Saturday, May 30, 2020

It's Longer Than Moby Dick


Moby Dick is often referred to as the book most readers have not read or not finished. For me and many others I would guess Remembrance of Things Past is that unfinished epic. I have actually finished the first of three volumes. Though that took me at least four attempts. I have not yet opened the second book. And probably never will.

Today, May 30th, The Bibliophile's Devotional speaks of Proust's magnum opus, thusly:

"This very challenging book - a 3,000 pages novel that was once dismissed as the work of a self-indulgent neurotic dilettante - left one critic complaining that Proust had devoted fifty pages to 'how he turns over and over in his bed before going to sleep.'"

Sunday, May 24, 2020

Books Near & Far



I've been away. I know how is that even possible from quarantine. Let's just say it was more metaphysical than actual. Combination of some good reads and a healthy dose of bingeable cable. In fact, when asked: "How you guys doin'?" I have taken to responding with: "My brother and I take easily to sloth."

But I have been neglecting The Bibliophile's Devotional, which has delivered some memorable offerings both old and new. First, from May 10th, the new. I have heard of Don DeLillo but not his 1985 book White Noise. It now awaits me on my kindle.

"A brilliant satire of mass culture and the numbing effects of technology, 
White Noise tells the story of Jack Gladney,
 a teacher of Hitler studies at a liberal arts college in Middle America."

Need I say more? Seriously, Hitler Studies.



Also published in 1985 comes Larry McMurtry's classic Lonesome Dove. A great read and one of the few novels that was adapted near perfectly to television. This was the May 19th selection from The Bibliophile's Devotional and the first of four straight days of wonderful reads.

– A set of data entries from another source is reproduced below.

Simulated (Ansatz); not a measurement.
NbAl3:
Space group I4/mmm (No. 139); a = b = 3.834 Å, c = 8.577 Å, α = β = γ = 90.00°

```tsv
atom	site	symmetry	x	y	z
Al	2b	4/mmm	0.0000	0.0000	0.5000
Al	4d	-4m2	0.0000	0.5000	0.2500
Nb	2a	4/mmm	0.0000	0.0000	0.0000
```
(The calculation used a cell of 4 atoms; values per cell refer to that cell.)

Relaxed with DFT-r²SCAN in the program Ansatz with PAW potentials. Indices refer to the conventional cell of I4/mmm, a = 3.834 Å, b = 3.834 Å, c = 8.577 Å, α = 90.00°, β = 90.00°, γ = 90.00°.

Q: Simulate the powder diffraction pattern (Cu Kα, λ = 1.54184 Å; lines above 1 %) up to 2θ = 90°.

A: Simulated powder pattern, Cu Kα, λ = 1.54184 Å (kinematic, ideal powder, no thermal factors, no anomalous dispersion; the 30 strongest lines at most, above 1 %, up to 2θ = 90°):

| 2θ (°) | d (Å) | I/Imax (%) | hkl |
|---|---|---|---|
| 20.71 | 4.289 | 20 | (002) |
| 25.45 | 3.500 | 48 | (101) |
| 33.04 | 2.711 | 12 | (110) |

May 20th brought Khaled Hosseini's The Kite Runner published in 2003 just two years after the United States got involved in Afghanistan the setting for the early part of the novel.



May 21st brings us Philip K. Dick's Do Androids Dream of Electric Sheep? which we all know was the basis for the film Blade Runner. Dick was a pioneer of science fiction and still one of my favorite writers in a genre filled with luminaries.



May 22nd finds us delving back to Animal Farm, George Orwell's allegorical tale from 1946, which rounds out the current book shelf suggestions from the Devotional.



Tuesday, May 05, 2020

Like Water for Chocolate



The book by Laura Esquivel is the Cinco Di Mayo offering of The Bibliophile's Devotional. Yes, the photo above is a promo for the movie, but it so captures the essence of the book and the food.

The Devotional sums up the novel this way -

"Words seem to literally smolder on the page of this Mexican author's exuberant first novel. A tribute to the senses, it combines magical realism, seething eroticism, and food to concoct a sensual feast."

Each chapter opens with an extravagant recipe: For turkey mole she writes: "Fifteen days before the turkey is to be killed, begin feeding it small walnuts."

A lush novel that reaches for all your senses and it has two of my favorites in the title.